This variable can only be changed if outside of a transaction. In other words, cannot be changed while inside a transactional context.

  • NAME: binlog_transaction_compression_level_zstd
  • VALUES: [1,22]
  • DEFAULT: 3
  • SCOPE: GLOBAL and SESSION
  • REPLICATED: NO
  • DYNAMIC: YES
  • PERSIST: PERSIST
  • PRIVILEGES REQUIRED: SUPER, SYSTEM_VARIABLES_ADMIN or SESSION_VARIABLES_ADMIN
  • DESCRIPTION: "Specifies the transaction compression level for ZSTD transaction compression in the binary log."

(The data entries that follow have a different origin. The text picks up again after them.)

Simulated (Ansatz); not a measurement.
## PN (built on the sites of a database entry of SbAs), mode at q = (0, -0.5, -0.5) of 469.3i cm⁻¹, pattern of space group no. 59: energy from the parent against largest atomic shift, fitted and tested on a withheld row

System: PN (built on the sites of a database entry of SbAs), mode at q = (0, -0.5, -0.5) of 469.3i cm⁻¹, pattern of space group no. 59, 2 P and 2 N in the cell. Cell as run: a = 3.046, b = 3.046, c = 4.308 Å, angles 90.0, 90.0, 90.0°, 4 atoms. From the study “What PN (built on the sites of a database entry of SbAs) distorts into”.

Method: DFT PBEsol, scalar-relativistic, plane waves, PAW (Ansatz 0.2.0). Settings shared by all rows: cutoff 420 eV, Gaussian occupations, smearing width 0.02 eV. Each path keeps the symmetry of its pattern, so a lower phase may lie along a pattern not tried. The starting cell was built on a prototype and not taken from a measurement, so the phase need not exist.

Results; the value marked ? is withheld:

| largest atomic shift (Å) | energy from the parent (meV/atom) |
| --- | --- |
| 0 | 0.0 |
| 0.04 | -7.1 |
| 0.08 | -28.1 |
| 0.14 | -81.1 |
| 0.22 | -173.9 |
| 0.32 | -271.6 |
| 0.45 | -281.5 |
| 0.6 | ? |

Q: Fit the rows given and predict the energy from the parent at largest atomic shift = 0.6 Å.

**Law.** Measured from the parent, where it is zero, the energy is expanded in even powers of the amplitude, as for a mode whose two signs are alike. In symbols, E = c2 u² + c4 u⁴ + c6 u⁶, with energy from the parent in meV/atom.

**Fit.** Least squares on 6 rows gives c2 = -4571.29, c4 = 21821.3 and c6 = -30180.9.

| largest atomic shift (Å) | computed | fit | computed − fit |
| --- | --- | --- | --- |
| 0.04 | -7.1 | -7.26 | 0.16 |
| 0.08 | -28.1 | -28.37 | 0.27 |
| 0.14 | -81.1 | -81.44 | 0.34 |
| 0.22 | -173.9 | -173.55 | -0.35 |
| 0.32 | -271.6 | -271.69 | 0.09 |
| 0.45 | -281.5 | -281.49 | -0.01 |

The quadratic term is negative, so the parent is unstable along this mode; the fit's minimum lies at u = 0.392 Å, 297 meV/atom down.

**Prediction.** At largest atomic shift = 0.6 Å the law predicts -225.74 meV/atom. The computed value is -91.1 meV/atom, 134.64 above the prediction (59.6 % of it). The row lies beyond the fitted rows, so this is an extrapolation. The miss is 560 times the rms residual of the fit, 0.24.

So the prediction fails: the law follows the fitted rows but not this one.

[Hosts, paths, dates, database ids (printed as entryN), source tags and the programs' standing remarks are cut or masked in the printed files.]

This variable can only be changed if outside of a transaction. In other words, cannot be changed while inside a transactional context.

Observability

Performance Schema

A new performance schema table shall show stats on compressed transactions in the binary log (i.e., an aggregate for all transactions, that were captured and eventually written out to the binary log, since the server was started or since the last TRUNCATE executed against the table).

TABLE: performance_schema.binary_log_transaction_compression_stats

FIELDS:

 Plugin_table table_binary_log_transaction_compression_stats::m_table_def(
   /* Schema name */
   "performance_schema",
   /* Name */
   "binary_log_transaction_compression_stats",
   /* Definition */
   " LOG_TYPE ENUM('BINARY', 'RELAY') NOT NULL"
   "   COMMENT \"The log type to which the transactions were written.\",\n"
   " COMPRESSION_TYPE VARCHAR(64) NOT NULL\n"
   "   COMMENT \"The transaction compression algorithm used.\",\n"
   " TRANSACTION_COUNTER BIGINT UNSIGNED NOT NULL"
   "   COMMENT \"Number of transactions written to the log\",\n"
   " COMPRESSED_BYTES_COUNTER BIGINT UNSIGNED NOT NULL"
   "   COMMENT \"The total number of bytes compressed.\",\n"
   " UNCOMPRESSED_BYTES_COUNTER BIGINT UNSIGNED NOT NULL"
   "   COMMENT \"The total number of bytes uncompressed.\",\n"
   " COMPRESSION_PERCENTAGE SMALLINT SIGNED NOT NULL"
   "   COMMENT \"The compression ratio as a percentage.\",\n"
   " FIRST_TRANSACTION_ID TEXT"
   "   COMMENT \"The first transaction written.\",\n"
   " FIRST_TRANSACTION_COMPRESSED_BYTES BIGINT UNSIGNED NOT NULL"
   "   COMMENT \"First transaction written compressed bytes.\",\n"
   " FIRST_TRANSACTION_UNCOMPRESSED_BYTES BIGINT UNSIGNED NOT NULL"
   "   COMMENT \"First transaction written uncompressed bytes.\",\n"
   " FIRST_TRANSACTION_TIMESTAMP TIMESTAMP(6)"
   "   COMMENT \"When the first transaction was written.\",\n"
   " LAST_TRANSACTION_ID TEXT"
   "   COMMENT \"The last transaction written.\",\n"
   " LAST_TRANSACTION_COMPRESSED_BYTES BIGINT UNSIGNED NOT NULL"
   "   COMMENT \"Last transaction written compressed bytes.\",\n"
   " LAST_TRANSACTION_UNCOMPRESSED_BYTES BIGINT UNSIGNED NOT NULL"
   "   COMMENT \"Last transaction written uncompressed bytes.\",\n"
   " LAST_TRANSACTION_TIMESTAMP TIMESTAMP(6)"
   "   COMMENT \"When the last transaction was written.\"\n",
   /* Options */
   " ENGINE=PERFORMANCE_SCHEMA",
   /* Tablespace */
   nullptr);

This table shall contain one row per compression algorithm (ZSTD or NONE) used and the log type (BINARY, RELAY) into which the compressed transaction was written into. This allows the user to calculate the compression ratio of the logs that it has persisted in the system.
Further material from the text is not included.